The additional time could be due to Reporting Services rendering the report in addition to querying the data. For example if you have 55,000 rows returned for the report and the report server then has to group, sort and/or filter those rows to render the report then that could take additional time.
I would have a look at the way the data is being grouped and filtered in the report, then review your stored procedure to see if you could offload some of that processing to the SQL code, maybe using some parameters. Try and aim to reduce the the amount of rows returned to the report to be the minimum needed to render the report and preferably try to avoid doing the grouping and filtering in the report itself.
I had such problem because of parameters sniffing in my SP. In SQL Management Studio when I run my SP, I recreated it with new execution plan (and call was very fast), but my reports used old bad plan (for another sequence of parameters) and load time was much longer than in SQL MS.
in the ReportServerDB you will find a table called ExecutionLog. you got to look up the catalog id of your report and check the latest execution instance. this can tell you the break-up of the times taken - for data retrieval, for processing, for rendering etc.
Use the SSRS Performance Dashboard reports to debug your issues.

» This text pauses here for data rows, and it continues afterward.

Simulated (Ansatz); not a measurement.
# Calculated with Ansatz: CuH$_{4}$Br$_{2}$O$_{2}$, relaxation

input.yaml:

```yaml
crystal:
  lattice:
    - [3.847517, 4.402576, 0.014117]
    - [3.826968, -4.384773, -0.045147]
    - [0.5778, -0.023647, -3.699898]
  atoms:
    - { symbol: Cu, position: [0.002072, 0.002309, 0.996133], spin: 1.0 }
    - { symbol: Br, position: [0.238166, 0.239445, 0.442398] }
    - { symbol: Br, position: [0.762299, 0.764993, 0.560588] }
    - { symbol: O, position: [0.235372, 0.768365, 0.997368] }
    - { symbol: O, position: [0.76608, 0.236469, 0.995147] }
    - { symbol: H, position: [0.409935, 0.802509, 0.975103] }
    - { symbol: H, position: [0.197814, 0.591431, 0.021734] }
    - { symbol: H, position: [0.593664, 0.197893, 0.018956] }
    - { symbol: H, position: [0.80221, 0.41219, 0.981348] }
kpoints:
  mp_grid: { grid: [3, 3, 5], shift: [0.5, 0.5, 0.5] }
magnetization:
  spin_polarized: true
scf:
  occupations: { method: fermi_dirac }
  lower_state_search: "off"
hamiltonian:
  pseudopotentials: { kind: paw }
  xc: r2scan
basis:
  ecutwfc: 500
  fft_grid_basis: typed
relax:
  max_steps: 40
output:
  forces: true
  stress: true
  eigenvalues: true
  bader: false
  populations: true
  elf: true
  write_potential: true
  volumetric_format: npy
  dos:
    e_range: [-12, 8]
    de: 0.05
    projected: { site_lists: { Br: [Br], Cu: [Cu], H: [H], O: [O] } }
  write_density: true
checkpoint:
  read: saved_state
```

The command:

Archaic question but because things like that are kinda recurring, my "quick and dirty" solution to improve SSRS, which works perfectly on large enterprise environments (I am rendering reports that can have up to 100.000+ lines daily) is to properly set the InteractiveSize of the page (for example, setting it to A4 size -21 cm ). When InteractiveSize is set to 0, then all results are going to be rendered as single page and this literally kills the performance of SSRS. In cases like that, queries that can take a few seconds on your DB can take forever to render (or cause an out of memory exception unless you have tons of redundant H/W on your SSRS server).
So, in cases of queries/ SP's that execute reasonably fast on direct call and retrieve large number of rows, set InteractiveSize and you won't need to bother with other, more sophisticated solutions.
I had a similar problem: a query that returns 4,000 rows and runs in 1 second on it's own was taking so long in SSRS that it timed out.
It turned out that the issue was caused by the way SSRS was handling a multi-valued parameter. Interestingly, if the user selected multiple values, the report rendered quickly (~1 second), but if only a single value was selected, the report took several minutes to render.
Here is the original query that was taking more than 100x longer to render than it should:
SELECT ...
FROM ...
WHERE filename IN (#file);
-- #file is an SSRS multi-value parameter passed directly to the query
I suspect the issue was that SSRS was bringing in the entire source table (over 1 million rows) and then performing a client-side filter.
To fix this, I ended up passing the parameter into the query through an expression, so that I could control the filter myself. That is, in the "DataSet Properties" window, on the "Parameters" screen, I replaced the parameter value with this expression:
=JOIN(Parameters!file.Value,",")
... (I also gave the result a new name: filelist) and then I updated the query to look like this:
SELECT ...
FROM ...
WHERE ',' + #filelist + ',' LIKE '%,' + FILENAME + ',%';
-- #filelist is passed to the query as the following expression:
-- =JOIN(Parameters!file.Value,",")
I would guess that moving the query to a stored procedure would also be an effective way to alleviate the problem (because SSRS basically does the same JOIN before passing a multi-value parameter to a stored procedure). But in my case it was a little simpler to handle it all within the report.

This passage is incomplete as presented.